The Case for Both Symmetrical and Asymmetrical Relationships
sorry i’m so late with this. i know i threatened to write it up last week, but, you know. spare time being what it is.
there are quite a few smart folks out there putting forth theories on why followers (vs. friends) are the “right” way to go. it’s good stuff. you should read it as a preface to this. it’s the kind of stuff i churn over all the time as chief web dude over at metaplace.
the crux of the discussion is what’s better? friends or followers? friends where, through granted requests, you explicitly create a two-way relationship with someone or followers where, by you “following” them back, you create an implicit two-way relationship.
and here’s my official thought, social media sites. (twitter, friendfeed, facebook, myspace, etc.) so listen up — you need both.
here’s why: both methods, regardless of how they are implemented, are dual purpose.
you create an important relationship between you and another person. you want to know what they’re doing. you want to keep in touch. it’s someone you care about. you know — that whole “social” thing.
it’s a scoreboard, man. who has the most friends? who’s the most popular? who has the biggest network of contacts? you know — a social leaderboard.
“so?” you say.
well. it leads to a problem. mostly, it’s all about the extra noise.
someone requests a friendship with you, either by clicking “add friend” or simply by following you, and you say “oh, i casually know that person” or “that was nice of them to follow me” and you confirm the relationship.
pretty soon, you have hundreds — even thousands in some cases depending on your notoriety — of friends.
well, as it turns out, that dunbar number isn’t really a lie despite facebook’s best efforts. you don’t really care intimately about all of those people. but, there you are, with a huge polluted friends list that you can’t really trim down without looking like a huge douche. (celebrities are mostly exempted from the “trim means douche” rule just because of the sheer number of fans they have)
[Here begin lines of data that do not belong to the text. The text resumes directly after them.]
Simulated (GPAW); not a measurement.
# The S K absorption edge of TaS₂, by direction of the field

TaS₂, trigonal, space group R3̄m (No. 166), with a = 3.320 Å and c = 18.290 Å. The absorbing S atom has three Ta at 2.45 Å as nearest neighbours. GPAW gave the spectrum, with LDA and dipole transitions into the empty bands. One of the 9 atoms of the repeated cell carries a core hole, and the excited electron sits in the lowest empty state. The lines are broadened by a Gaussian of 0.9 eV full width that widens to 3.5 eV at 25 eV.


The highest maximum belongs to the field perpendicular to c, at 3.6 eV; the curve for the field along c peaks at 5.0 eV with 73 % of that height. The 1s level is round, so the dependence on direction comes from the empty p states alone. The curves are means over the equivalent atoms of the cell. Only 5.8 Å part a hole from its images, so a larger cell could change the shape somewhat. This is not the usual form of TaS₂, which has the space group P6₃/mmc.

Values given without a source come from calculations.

you start dropping all those people you knew back in high school or your friend’s parents or whatever from your public friends list, you’re gonna get called on it. just ask kevin rose.
this is a lot of words to really explain something pretty simple: we need to use something akin to the rss model.
you have private friends.
and you have public subscribers.
this still gives you a public scoreboard number that you can show off like a freakin’ badge of honor and yet, you still can have a smaller, more manageable list of “important people” that you care about.
subscriber is easy and carefree. very asymmetrical. like twitter’s followers. you subscribe. they subscribe. everyone subscribes! it’s free love and big points for all my friends! … er… followers. er… subscribers.
friends, however, is an explicit declaration by both people to “become friends” or promote the simple subscriber relationship to a full-on “lemme know ALL your dirt” relationship. nobody outside of you two has to know about the relationship. it can stay clean and pure.
best of all, it gives you a chance to filter the data accordingly. (this is where i pwn all you who are saying to yourselves “why not just use followers and groups, noob!”) the data you care about is going to be different from friend to subscriber. you have two different buckets where data pours into.
let us use facebook as an example.
raise your hand if you hate, hate, hate getting all the retarded app requests from every single person on facebook that you’ve friended. *scans the room and sees everyone but crazy aunt hilda in the back has their hand raised*
if you merely subscribe to someone, you wouldn’t get those. you’d get explicit updates (comments, photos, direct messages, etc.) they put out, but not all of the app spam we all “love.”
all that goes into a subscriber bucket (prolly more like a lake, really) that you can dip your toes into and pull out memes or themes every now and then or just submerge yourself and let the noise of it all just wash over you.
however, your newly minted m3mnoch-proposed friends would be sending you full feeds of everything like normal. all the subscriber stuff, plus app notes or anything else that they’re doing that would implicitly be interesting to you. because, if they’re one of the 10 or 20 friends you actively follow and they update their facebook bowling app (is there really one?) with the turkey they just threw, dude — you wanna know! cause you’re prolly playing the same game! right now! (i promise i won’t tell…)
…especially if that saves them the email they’d have to send to you bragging about it anyway.
and then! then, you don’t have to worry about spammy updates! the people who you are real friends with would now only include the people you’re prolly on im with all day anyway.
and once you can get the wires that tight, there’s all kinds of cool integration you can do. automatic trust-type stuff you just can’t assume with today’s friending setups. not to mention awesome data mining and discovery stuff you can assemble from a developer’s standpoint.
hell. you might even be able to pull all that external im conversation onto your site.
i mean, wouldn’t it be nice to not have to worry about how many people billy sends an app request to because you would know that all his friends — not subscribers — are honest-to-god interested in it?